The wait is finally over, and we yet to have the grand appearance of the Tiger Lake-H series on Geekbench. According to sources, Intel’s Core i7-11370H is a quad-core processor that comes with 12 MB of L3 cache plus 1.25 MB of L2 cache and 320 KB of combined L1 cache. The processor is a Hyper-Threaded processor with a base clock of 3.29 GHz and a boost clock of 4.79 GHz.
According to sources, intel’s Core i7-11370H has been manufactured on its Tiger Lake-U platform, which is highly unusual. But the processor is named Core i7-11370H, which should imply that it is based on the Tiger Lake-H platform. Intel, you have confused us. Due to this, many conspiracy theories are going on around the internet. One of them states that the Core i7-11370H is Intel’s 35 W Tiger Lake-H series processor. If it is accurate, the Core i7-11370H will be Intel’s equivalent to AMD’s HS-series of 35 W APUs.
However, the Core i7-11370H has scored 1,420 points in Geekbench single-core tests and 4,964 in its multi-core benchmark. The results are not a joke and prove that intel’s Core i7-11370H is a serious powerhouse. The scores put intel’s Core i7-11370H 17% ahead of its Core i5-10300H, especially in the multi-core benchmark. The benchmark score of Core i7-11370H is beyond anything the Comet Lake-H processor can achieve. The multi-core score of the Core i7-11370H is still within a margin of error with the Ryzen 7 4700U and is still lacking behind the Ryzen 5 4600H.

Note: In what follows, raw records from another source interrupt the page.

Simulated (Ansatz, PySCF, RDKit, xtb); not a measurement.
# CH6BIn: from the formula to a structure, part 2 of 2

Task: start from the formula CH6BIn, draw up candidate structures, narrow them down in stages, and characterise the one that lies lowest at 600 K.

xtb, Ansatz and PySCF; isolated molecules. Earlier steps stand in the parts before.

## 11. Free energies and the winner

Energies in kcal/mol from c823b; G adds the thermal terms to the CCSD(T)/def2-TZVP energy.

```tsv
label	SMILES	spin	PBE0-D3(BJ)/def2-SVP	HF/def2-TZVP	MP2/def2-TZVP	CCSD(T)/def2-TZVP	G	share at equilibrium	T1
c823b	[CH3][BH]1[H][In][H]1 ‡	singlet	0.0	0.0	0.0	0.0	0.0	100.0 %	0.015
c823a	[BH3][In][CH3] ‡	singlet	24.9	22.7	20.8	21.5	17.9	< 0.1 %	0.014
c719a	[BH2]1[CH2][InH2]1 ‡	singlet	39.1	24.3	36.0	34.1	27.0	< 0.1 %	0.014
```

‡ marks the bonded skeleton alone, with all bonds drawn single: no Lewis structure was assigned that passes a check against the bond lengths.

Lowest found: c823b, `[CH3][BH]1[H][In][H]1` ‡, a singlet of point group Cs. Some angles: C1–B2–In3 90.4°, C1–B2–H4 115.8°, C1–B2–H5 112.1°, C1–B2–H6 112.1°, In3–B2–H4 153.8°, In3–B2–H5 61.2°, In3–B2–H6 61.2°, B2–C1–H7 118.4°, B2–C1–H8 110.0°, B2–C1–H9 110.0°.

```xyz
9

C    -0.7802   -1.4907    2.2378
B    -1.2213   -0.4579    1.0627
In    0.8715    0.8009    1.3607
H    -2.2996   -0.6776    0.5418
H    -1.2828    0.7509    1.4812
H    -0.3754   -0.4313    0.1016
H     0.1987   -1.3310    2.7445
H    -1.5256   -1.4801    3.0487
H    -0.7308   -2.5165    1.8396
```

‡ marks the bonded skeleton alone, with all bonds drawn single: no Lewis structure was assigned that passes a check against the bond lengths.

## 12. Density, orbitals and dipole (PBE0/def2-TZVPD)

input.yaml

The Tiger Lake-H platform is indeed the next-gen processor line-up from intel. It may be leagues ahead of its predecessors, but it is still lagging behind AMD’s powerhouse processors. Whether AMD’s Zen 3 architecture is superior to intel’s Tiger Lake architecture or its merely specs matter is still unknown. But one thing is sure that intel needs to pick up its pace to hold its dominance in the market.